The motor industry says more time is needed to implement clean car standards designed to slash carbon emissions it says are the "most aggressive anywhere in the world".
Meanwhile American electric vehicle and clean energy company Tesla, the world's most valuable carmaker, has hit back with representatives today, telling politicians New Zealand is well behind comparable countries and risks becoming a dumping ground for dirty, high-emitting vehicles.
Parliament's transport select committee has been hearing submissions into new clean car rules.
They include the clean car discount, which gives a rebate on cleaner vehicles paid for by levying a charge on dirty ones; and the clean car standard, which encourages importers to bring clean cars into the country by forcing them to balance out imports of polluting vehicles by also importing clean ones.
Automakers that failed to balance the importing of "clean" and "dirty" vehicles, would have to pay penalties.
The Bill aims to rapidly reduce carbon dioxide emissions from light vehicles, helping meet climate change targets.
Representatives of the Motor Trade Association (MTA) told the committee the targets were "the most aggressive anywhere in the world".
These would see average emissions of most imported new and used passenger vehicles at 145 grams per kilometre by 2023, and more than halving to 63.3g/km in 202.
The MTA said these were also unreasonable, as they sought to get ahead of major automotive markets and failed to acknowledge New Zealand's link to the Australian market.
MTA strategy manager Greig Epps said this would simply result in the industry not achieving the targets, and penalties flowing on to consumers.

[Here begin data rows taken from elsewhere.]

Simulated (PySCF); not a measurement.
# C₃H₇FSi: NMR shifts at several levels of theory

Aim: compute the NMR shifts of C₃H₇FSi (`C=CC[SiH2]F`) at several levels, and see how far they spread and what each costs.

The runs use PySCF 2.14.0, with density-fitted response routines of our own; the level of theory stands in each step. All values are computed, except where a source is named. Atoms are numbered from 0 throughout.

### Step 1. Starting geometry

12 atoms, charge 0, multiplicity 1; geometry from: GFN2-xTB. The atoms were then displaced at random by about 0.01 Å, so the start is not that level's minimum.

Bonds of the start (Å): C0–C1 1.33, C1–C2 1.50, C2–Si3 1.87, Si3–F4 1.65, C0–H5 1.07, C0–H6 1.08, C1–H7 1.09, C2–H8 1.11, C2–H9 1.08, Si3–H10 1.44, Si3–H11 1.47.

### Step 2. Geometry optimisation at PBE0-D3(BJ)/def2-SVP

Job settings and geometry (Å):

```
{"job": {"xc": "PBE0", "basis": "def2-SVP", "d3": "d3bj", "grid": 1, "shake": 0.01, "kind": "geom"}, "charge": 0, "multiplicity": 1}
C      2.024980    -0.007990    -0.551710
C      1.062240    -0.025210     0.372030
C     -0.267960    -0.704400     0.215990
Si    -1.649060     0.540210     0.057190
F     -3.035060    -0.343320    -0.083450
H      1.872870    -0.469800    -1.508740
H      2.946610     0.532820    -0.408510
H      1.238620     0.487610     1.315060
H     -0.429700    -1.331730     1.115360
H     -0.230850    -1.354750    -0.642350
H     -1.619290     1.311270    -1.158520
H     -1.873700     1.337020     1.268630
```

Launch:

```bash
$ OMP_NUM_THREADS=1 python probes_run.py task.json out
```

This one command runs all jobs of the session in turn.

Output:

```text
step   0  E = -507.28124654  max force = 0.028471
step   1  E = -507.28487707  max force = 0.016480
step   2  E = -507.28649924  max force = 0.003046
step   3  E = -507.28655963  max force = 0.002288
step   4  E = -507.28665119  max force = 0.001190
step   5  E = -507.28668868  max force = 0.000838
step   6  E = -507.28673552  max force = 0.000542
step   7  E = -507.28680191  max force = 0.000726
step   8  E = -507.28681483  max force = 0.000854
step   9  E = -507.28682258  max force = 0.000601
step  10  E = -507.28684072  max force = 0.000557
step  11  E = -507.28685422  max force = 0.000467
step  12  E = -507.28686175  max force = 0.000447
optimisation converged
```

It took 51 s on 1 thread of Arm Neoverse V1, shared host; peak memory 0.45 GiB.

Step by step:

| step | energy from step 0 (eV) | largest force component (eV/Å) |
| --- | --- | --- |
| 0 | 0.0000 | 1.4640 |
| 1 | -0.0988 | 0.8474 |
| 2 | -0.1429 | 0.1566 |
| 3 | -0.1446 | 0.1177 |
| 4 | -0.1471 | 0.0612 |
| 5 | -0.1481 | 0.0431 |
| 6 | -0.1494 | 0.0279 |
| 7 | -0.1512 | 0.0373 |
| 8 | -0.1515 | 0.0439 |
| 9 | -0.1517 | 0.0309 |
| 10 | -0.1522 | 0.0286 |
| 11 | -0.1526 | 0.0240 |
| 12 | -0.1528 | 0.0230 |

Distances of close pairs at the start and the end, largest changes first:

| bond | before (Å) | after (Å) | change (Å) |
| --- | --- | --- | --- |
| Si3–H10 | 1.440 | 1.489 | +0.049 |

Electric utes, for example, were still three to four years away from being more common in the market and unlikely to reach New Zealand until near the end of the decade, he said.
To reach the targets in the Bill in 2027, at least 50 per cent of new vehicles would need to be zero emissions, he said.
"While we wish we could get that many by then, it is not possible."
The MIA recommended New Zealand instead set its own standards to follow those of other jurisdictions, namely meet the European Union's 2030 targets by 2032 here.
The Automobile Association (AA) said in its submission the Bill would highly likely lead to the range of affordable vehicles available to New Zealanders declining very quickly and prices escalate rapidly.
"This would reduce demand for vehicles and hence the turnover of vehicles entering the fleet as New Zealanders opt to keep and maintain the vehicles they already have for longer."
AA national policy and research manager Simon Douglas said they supported the goals and framework, but believed the proposed rate of change required to meet the targets were "too onerous and practically unattainable in the timeframe outlined".
Tesla representative Sam McLean said in the contrary the proposed targets were "very modest and reasonable in an international context".
The United Kingdom had pledged to ban combustible engine motor vehicles by 2030, along with Sweden and Denmark, for example.
"This is out in the middle of the pack."
McLean said they recommended charges for non-compliance were increased.
When asked by National MP David Bennett about the ability to meet electric vehicle demand to meet the standards, Tesla senior counsel Joe Mendelson said their production had grown in line with clean car policy, particularly in the United States.
They had gone from producing 3000 vehicles in 2012, when standards were introduced, to over a million this year. They aimed to build 20 million a year by 2030.
Tesla said in its written submission the poor supply of electric vehicles from legacy automakers was due to decisions those companies had made to neglect the EV market.
"Legacy automakers will tell this committee that they cannot supply adequate numbers of lower emissions vehicles to meet the Clean Vehicle Standard.
"This may be true but, in saying so, they are simply stating that they have chosen not to invest in low emissions vehicles and they now want to hold back New Zealand's transition to sustainable transport as a result," Tesla said.